Positive outlook for the port sector in the Baltic Sea but recovery seems to be taking longer than previously expected
​The Baltic Port Index (BPI) that gives a general overview of ports’ expectations for the upcoming year in the Baltic Sea has risen notably since last year. It is at 50 now (18 last year), indicating positive outlook for 2011 in the port sector. However, ports are expecting that peak cargo volume levels that were experienced just before current economic downturn will not be reached again in the Baltic Sea before 2012 or 2013.
Prospects for all cargo types are good but the ‘other dry cargo’ market (non-bulk, including unitized cargo) is expected to develop better than the bulk cargo market in the Baltic Sea in 2011.

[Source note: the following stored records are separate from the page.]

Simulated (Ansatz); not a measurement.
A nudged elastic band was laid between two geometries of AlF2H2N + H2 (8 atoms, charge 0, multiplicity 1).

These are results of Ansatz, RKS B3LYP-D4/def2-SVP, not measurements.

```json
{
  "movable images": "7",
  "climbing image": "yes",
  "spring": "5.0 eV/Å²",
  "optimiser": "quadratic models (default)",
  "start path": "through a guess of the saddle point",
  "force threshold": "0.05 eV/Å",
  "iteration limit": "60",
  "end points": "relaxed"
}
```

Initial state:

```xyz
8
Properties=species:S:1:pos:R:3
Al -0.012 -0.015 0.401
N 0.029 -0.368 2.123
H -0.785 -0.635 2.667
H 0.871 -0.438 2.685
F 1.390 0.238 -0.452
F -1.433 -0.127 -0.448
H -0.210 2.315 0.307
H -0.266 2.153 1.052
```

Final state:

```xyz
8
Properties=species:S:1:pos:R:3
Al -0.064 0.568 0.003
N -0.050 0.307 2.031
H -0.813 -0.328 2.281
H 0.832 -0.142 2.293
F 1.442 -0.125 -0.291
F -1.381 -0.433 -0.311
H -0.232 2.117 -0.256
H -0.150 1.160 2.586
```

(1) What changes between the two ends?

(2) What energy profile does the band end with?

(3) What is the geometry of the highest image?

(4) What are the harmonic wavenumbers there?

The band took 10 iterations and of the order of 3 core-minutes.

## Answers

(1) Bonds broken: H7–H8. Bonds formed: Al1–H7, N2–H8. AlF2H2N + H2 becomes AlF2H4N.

Capacity and investments to increase in many ports

More ports report future capacity increases and port investments compared with the last year’s Barometer. Over half report that the capacity in their port will increase in 2011. Similarly, over half foresee higher investments in their port for 2011.
Recent development: changes in the cargo structure of Baltic Sea ports and growth in vessel size
Majority of ports has reported changes in their cargo structure since the beginning of 2009. There has been volatility in certain cargo types, for example in oil and oil products, during the last two years. Another notable short-term trend is the increase in the size of vessels visiting ports since the beginning of 2009.

Background to the survey

The Baltic Port Barometer is a survey designed to provide short-term trend information on Baltic Sea port development, by assessing business and traffic prospects across the Baltic Sea region. The Barometer comprises a set of qualitative information that is collected from top-level port authority representatives in the Baltic Sea region. A total of 49 seaport authorities around the Baltic Sea participated in the third Baltic Port Barometer survey, conducted during two months in June-August 2010. The survey was conducted by the Centre for Maritime Studies at the University of Turku, Finland, in co-operation with the Baltic Ports Organization (BPO).